On being reasonable

The discussion on why Apple is cheap was very useful. The debate brought into focus the possible causes for pessimism in the face of overwhelming evidence to the contrary. But maybe there is yet another explanation. The way the data was presented was as a difference between historic and projected growth rates. Is this the way analysts actually think?

Perhaps they don’t project growth based on historic growth, but project earnings given historic earnings. In other words they don’t look at the first derivative (change in earnings) but the  shape of the actual data.

The following chart shows that data, i.e. forecasts as an extension of a sales trajectory. The blue area are actuals and the grey branches show projections at a given end of fiscal year.

Seen this way, we can imagine how the projections can be considered “reasonable”. Some appear to be linear extrapolations while others show up as the end of “S-curves”.[2]

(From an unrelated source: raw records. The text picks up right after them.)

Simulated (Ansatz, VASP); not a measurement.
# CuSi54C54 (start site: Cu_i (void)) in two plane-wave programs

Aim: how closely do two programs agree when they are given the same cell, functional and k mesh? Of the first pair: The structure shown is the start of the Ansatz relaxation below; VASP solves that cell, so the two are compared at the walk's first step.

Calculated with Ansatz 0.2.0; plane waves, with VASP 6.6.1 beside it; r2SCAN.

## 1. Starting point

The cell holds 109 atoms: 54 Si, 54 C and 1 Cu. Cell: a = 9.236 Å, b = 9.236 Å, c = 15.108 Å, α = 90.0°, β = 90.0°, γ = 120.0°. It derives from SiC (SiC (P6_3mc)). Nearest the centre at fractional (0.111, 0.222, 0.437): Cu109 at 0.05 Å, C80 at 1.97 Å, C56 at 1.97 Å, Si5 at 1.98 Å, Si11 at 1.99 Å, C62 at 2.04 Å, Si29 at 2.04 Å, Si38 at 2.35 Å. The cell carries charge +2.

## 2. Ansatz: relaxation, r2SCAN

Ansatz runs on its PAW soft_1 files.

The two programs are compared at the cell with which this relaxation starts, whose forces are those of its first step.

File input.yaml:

What none of them imply is  exponential growth. But would forecasting exponential growth be considered reasonable? Clearly not since it’s never been consensus. But disruptive companies do follow non-linear growth. In fact, every company that has gone from being small to being big (which is to say all large companies) went through non-linear growth phases. The “natural” shape of growth is exponential.

The failure is therefore not of reason but of failing to use a model that assumes acceleration of sales. I believe that institutional financial advisors are conditioned (or coerced) into assuming that nothing unreasonable ever happens. That seems like a completely flawed foundation to stand on.

Notes:

  1. This post is inspired by the New York Times chart showing budget forecasts.